The Ohio law, which also bars marital benefits for unmarried partners - homosexual or heterosexual - is the latest success for a campaign that began in 1996 when Congress passed its Defense of Marriage Act.
Since then, 37 state legislatures have jumped on the bandwagon with so-called DOMA laws. Pennsylvania and Delaware lawmakers approved bans on same-sex marriage in 1996. New Jersey lawmakers have not done so.
"The [Massachusetts] court is bucking a trend," said Kristie Rutherford, director of state and local affairs for the conservative Family Research Council, based in Washington. "These states have anticipated what Massachusetts would do and . . . enacted these laws to preempt it."
The scope and restrictions of state laws on marriage could affect anybody who moves from one state to another. The federal government traditionally has stayed out of such regulation, letting states decide whether to recognize one another's laws.
To advocates of marriage rights and benefits for gays and lesbians, the state-by-state trend is really a "last-ditch political campaign by the right wing to . . . freeze as much discrimination in place before they lose the battle," said Evan Wolfson, executive director of the New York-based group Freedom to Marry.

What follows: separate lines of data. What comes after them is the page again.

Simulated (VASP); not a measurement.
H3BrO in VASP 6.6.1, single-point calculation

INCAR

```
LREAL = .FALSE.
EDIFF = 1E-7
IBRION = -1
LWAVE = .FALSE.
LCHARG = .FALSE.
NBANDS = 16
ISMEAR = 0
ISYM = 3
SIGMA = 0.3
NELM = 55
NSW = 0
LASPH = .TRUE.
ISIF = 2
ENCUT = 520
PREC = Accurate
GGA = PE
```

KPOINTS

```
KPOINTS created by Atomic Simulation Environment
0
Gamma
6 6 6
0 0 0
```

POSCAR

Wolfson likened the Massachusetts court to the first state court in the 1940s that overturned a ban on interracial marriage, despite widespread public skepticism and opposition by a majority of states at the time.
"Some state had to go first," Wolfson said.
Despite the trend, gay, lesbian and civil rights activists have made some inroads. They have staved off DOMA laws in about a dozen states and won explicit guarantees of some marital benefits by private companies, some municipalities, including Philadelphia, and a few states, most recently New Jersey.